Configuring AWS & Local Environment for MLOps Pipelines Project
Welcome to this post which will be the first in a series where I implement an end-to-end ML (Machine Learning) pipeline. To do this I will be using AWS (Amazon Web Services) and some of the tools on offer at Amazon i.e. SageMaker etc. This post aims to get you set up with an environment which you can then use to implement your own pipeline.
The code for this project can be found in my GitHub (4igeek) repository.
What are we going to be building?
We are going to be working with the penguins dataset for this project. We will be trying to predict whether a penguins species.
This is what we are going to be building:
- Training Pipeline
- Inference Pipeline
- Deployment Pipeline
- Data/Model Monitoring
Before we get into the nuts and bolts of this we need to create a new environment on our computer to work in. To do this, create a folder somewhere that you’ll be able to locate easily and then run the following lines of code in your terminal (ensuring you are in the same location in your terminal).
python -m venv my_env
my_env/Scripts/activate
\\ I called my venv “ml_env” but you can call it what you like.
If you’ve done that successfully you should see your environment name displayed just before the path that you are currently in (in your terminal).
Now, you need to visit AWS and then log in using the “root” user account. Then once you’re inside we need to visit the IAM (Identity and Access Management) area because this is where we’re going to configure the users for our pipeline. We’re going to create a new user for our project because we don’t want to access our AWS account using the “root” user from our code (or terminal etc). Once we’ve created this user, we’ll then be using it to access our AWS account.

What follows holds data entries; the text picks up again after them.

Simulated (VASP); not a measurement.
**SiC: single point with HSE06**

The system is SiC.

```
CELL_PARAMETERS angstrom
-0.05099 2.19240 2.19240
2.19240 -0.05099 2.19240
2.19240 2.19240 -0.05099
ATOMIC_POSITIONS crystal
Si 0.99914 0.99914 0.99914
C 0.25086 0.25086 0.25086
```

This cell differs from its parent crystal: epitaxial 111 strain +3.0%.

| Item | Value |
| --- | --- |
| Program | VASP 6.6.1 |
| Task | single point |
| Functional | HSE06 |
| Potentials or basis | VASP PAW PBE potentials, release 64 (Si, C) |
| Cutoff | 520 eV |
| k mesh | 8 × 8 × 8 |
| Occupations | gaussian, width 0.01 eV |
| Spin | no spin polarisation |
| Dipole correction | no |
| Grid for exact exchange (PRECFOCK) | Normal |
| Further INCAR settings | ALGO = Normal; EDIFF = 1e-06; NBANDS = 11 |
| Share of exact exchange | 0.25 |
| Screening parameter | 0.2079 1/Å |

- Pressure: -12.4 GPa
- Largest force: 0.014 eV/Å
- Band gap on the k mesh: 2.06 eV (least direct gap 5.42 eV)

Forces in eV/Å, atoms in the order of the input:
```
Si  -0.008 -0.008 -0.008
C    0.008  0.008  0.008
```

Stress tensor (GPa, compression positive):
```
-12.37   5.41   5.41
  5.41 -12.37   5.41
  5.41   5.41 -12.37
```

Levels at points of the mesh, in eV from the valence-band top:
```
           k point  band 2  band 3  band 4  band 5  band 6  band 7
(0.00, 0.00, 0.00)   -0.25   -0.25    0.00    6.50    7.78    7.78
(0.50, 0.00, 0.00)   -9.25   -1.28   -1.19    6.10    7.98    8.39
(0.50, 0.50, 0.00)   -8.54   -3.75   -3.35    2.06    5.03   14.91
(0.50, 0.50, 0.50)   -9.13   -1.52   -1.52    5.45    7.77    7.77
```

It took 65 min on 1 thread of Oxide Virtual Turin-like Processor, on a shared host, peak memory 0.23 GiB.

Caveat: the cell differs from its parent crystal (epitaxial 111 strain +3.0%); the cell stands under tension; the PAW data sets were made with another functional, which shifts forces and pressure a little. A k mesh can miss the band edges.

Once you’re logged in and have found the IAM Dashboard (you can search for “IAM” in the search bar at the top and IAM will show up) we’ll then need to click on “Users” to go through to the users area.
Once there, we’re then going to click on “Create User” which will then take us through the process of creating a new user. For this example I’m going to create a user called “ml_ops” and then I’m going to check the “Provide user access to the AWS Management Console” option and then the “I want to create an AIM user” radio button.
For this example we want to get a user setup quickly so we’re not going to bother with the “Users must create a new password at next login” option. If this were in production for a client, then you would need to go down that route. For now, we just want fast and easy access to our AWS. So leaving everything else as default, we now are going to click the “next” button at the bottom of the page.
This will take us to the next page where we need to set permissions for the new user. We are going to do this by attaching the policy directly.
We then need to attach the AdministratorAccess policy to the user.
This will give admin access to the user. If this was for a client, we could consider creating a new type of user that could only access what they need to but for now, we’re just looking at getting set up quickly. Once that has been checked click the “next” button and that will take us to a summary page for the new user. As long as the steps have been followed so far, you should be good to click on the “Create User” button (which will create the new user for us).
When we arrive on the next page it is time to grab the password that was created for us (click the “Show” button to see the password and then store it somewhere safe for future use). Once all that is done then click on the “Return to user list” button which will take you back to the main “Users” page where we will see our new user.
Once we’ve done this we’re going to install the AWS CLI (Command Line Interface) onto our computer. When you click on the AWS CLI link you’ll be taken to a page where you can install the correct version for your operating system (AWS provides instructions for the various operating systems).
Once we’ve done that we then need to configure the CLI. The first thing we need to do is to create an access key so that connect to AWS from our command line. To do this, go back to your list of users (in the IAM dashboard) and click on the user you just created. Once there, click on the “Security credentials” tab that is on that page.
Once you get inside of the “Security credentials” tab you’re going to see the access keys area (something like the 4th block down from the top) and from there we are going to create a new access key.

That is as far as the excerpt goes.